This looks complicated, but let’s try to compare it to $\frac{3}{2}$. We rewrite

$S_3=1+\frac{\frac{1}{2}(b_2+2)(b_3+2)-\frac{1}{2}b_2b_3}{(b_2+2)(b_3+2)}=\frac{3}{2}-\frac{1}{2}\frac{b_2b_3}{(b_2+2)(b_3+2)}.$

OK, let’s do the same for $n=4$. We omit some of the steps; do them yourself.

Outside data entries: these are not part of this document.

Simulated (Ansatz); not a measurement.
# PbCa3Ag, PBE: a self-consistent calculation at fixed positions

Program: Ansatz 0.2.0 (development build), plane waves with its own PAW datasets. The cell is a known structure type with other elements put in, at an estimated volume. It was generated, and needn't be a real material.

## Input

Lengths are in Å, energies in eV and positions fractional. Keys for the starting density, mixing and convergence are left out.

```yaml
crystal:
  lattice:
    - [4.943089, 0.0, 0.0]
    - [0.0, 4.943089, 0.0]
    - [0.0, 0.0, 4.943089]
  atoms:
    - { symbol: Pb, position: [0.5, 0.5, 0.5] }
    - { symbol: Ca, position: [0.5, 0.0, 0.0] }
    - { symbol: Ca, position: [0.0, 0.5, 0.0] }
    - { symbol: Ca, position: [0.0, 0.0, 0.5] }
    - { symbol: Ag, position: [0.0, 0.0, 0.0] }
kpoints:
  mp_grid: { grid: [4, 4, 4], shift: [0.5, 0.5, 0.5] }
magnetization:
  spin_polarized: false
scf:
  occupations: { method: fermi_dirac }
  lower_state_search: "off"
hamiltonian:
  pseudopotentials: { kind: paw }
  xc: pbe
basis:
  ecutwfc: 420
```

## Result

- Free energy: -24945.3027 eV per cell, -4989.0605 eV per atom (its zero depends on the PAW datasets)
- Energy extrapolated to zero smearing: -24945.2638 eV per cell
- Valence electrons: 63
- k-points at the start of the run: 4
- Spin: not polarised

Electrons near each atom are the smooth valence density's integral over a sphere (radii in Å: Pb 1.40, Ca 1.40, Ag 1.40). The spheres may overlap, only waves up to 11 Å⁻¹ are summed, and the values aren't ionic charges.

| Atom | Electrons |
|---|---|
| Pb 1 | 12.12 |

$S_4=1+\frac{1}{b_2+2}+\frac{1}{b_2+2}\frac{b_2}{b_3+2}+\frac{1}{b_2+2}\frac{b_2}{b_3+2}\frac{b_3}{b_4+2}=\frac{3}{2}-\frac{1}{2}\frac{b_2b_3b_4}{(b_2+2)(b_3+2)(b_4+2)}.$

We see a pattern! (What is it?) Even $S_2$ fits into this pattern, because we have $S_2=\frac{3}{2}-\frac{1}{2}\frac{b_2}{b_2+2}$. Now, given that this pattern holds, we need to show that the subtracted term goes to 0. Since we’re multiplying numbers of the form $\frac{x}{x+2}$ together, the subtracted term would go to 0 if $\frac{x}{x+2}$ has absolute value smaller than 1, and is bounded away from 1, which we can check. We are now ready to write a formal proof. (I’ll write a complete proof, at the cost of some repetition with the above material.)

Proof of A2.

The equation $b_n=b_{n-1}a_n-2$ gives us

$a_n=\frac{b_n+2}{b_{n-1}}. \qquad(1)$

Lemma 1 (Formula for partial sum). For any $n\ge 2$,

${}S_m:=\sum_{n=1}^m \frac{1}{a_1\cdots a_n}=\frac{3}{2}-\frac{1}{2}\frac{b_2\cdots b_m}{(b_2+2)\cdots (b_m+2)}.$

Proof of Lemma 1. We proceed by induction. For $m=2$, we find by computation $S_2=1+\frac{1}{b_2+2}=\frac{3}{2}-\frac{1}{2}\frac{b_2}{b_2+2}$. Now suppose the lemma holds for $m$; we show it holds for $m+1$. We have, using the induction hypothesis and (1) (noting $a_1=1$) that

$S_{m+1}=S_m+\frac{1}{a_1\cdots a_{m+1}}=\frac{3}{2}-\frac{1}{2}\frac{b_2\cdots b_m}{(b_2+2)\cdots (b_m+2)}+\frac{b_2\cdots b_n}{(b_2+2)\cdots (b_{m+1}+2)}.$

$=\frac{3}{2}+\frac{-\frac{1}{2}b_2\cdots b_m(b_{m+1}+2)+b_2\cdots b_m}{(b_2+2)\cdots (b_m+2)(b_{m+1}+2)}=\frac{3}{2}-\frac{1}{2}\frac{b_2\cdots b_m}{(b_2+2)\cdots (b_m+2)}.$

This finishes the induction step and the proof.  [Side note: if you prefer can also rewrite the sum as a “telescoping sum” to prove this lemma.] $\square$

Lemma 2 (Bound for error term). Let $C$ be a positive constant, and suppose $0. (NOTE THIS IS WHERE WE USE THE BOUNDEDNESS CONDITION.) Then $\left|\frac{x}{x+2}\right|< \frac{C}{C+2}<1$.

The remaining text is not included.